Category: Governance & Enforcement
Subcategory: Identity
Module: Chain of Control
Type: Identity Module

Standard: OBIDENITY™ — Origin-Bound Identity Standard
Version: 1.0
Status: Canonical · Open Standard
Effective Date: 19 March 2026

Authority: OOF™ Origin Open Foundation™
Founder & System Design Architect: Miroslav Pis
Protection: MIP™ — Methodological Intellectual Property
Canonical Language: English (UCL™)

Canonical Definition

Chain of Control defines the structural conditions under which control, authority,
and responsibility over an identity remain continuous, traceable, and non-
transferable without record.

Integrity exists only when every action affecting identity can be linked to a
responsible actor within a continuous chain of control.


Why This Matters

An identity without defined control cannot be governed.

Without a chain of control:

  • identity actions may have no accountable actor
  • authority may be transferred without trace
  • responsibility may become fragmented
  • identity may be manipulated without detection

This creates systems where identity exists, but responsibility does not.

Chain of Control ensures that identity is always linked to accountable authority.

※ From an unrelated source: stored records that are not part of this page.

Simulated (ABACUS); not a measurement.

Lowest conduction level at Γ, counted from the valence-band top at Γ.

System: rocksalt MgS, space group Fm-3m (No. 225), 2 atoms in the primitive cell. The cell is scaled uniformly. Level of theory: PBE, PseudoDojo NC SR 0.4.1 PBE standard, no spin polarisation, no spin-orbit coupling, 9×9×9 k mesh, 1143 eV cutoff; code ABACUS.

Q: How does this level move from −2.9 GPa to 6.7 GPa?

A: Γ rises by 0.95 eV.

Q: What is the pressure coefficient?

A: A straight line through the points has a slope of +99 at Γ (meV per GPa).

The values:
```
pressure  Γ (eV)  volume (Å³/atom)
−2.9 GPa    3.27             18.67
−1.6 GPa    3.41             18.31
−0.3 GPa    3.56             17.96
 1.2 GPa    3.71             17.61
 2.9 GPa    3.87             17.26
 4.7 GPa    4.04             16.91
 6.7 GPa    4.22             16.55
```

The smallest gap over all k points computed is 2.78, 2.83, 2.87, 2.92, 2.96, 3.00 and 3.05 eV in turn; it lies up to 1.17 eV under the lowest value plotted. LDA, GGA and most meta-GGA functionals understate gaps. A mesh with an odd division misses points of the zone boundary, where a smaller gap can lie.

Minimum Implementation Framework (MIF)

Step 1 — Define Control Authority

Identity must have a defined controlling authority.

Minimum requirement:

  • identifiable controlling entity
  • defined authority scope
  • clear ownership or control reference

Step 2 — Trace All Control Actions

All actions affecting identity must be traceable.

Minimum requirement:

  • identifiable actor for each action
  • recorded control events
  • time-linked action history

Step 3 — Preserve Control Continuity

Control must remain continuous across time.

Minimum requirement:

  • no gaps in control chain
  • no undefined transitions
  • no anonymous authority changes

Step 4 — Prevent Untraceable Transfer

Control must not be transferred without record.

Minimum requirement:

  • traceable control transfer
  • no hidden delegation
  • no loss of accountability

Use Case 1 — Identity Ownership and Transfer

Scenario
An identity is transferred between individuals, organizations, or systems.


Application
Chain of Control ensures that each transfer is recorded and traceable, preserving
responsibility.


Result
  • clear ownership history
  • traceable authority transitions
  • no loss of accountability

Use Case 2 — AI Agent Control and Governance

Scenario
An AI agent operates under changing control, such as different operators or
governing entities.


Application
Chain of Control ensures that all control actions and authority changes are recorded
and linked to responsible actors.


Result
  • traceable governance of AI identity
  • clear accountability for actions
  • reduced risk of uncontrolled identity manipulation

Structural Principle


Control without traceability is not control.
Responsibility without continuity does not exist.


Closing Statement


An identity without accountable control is not governable.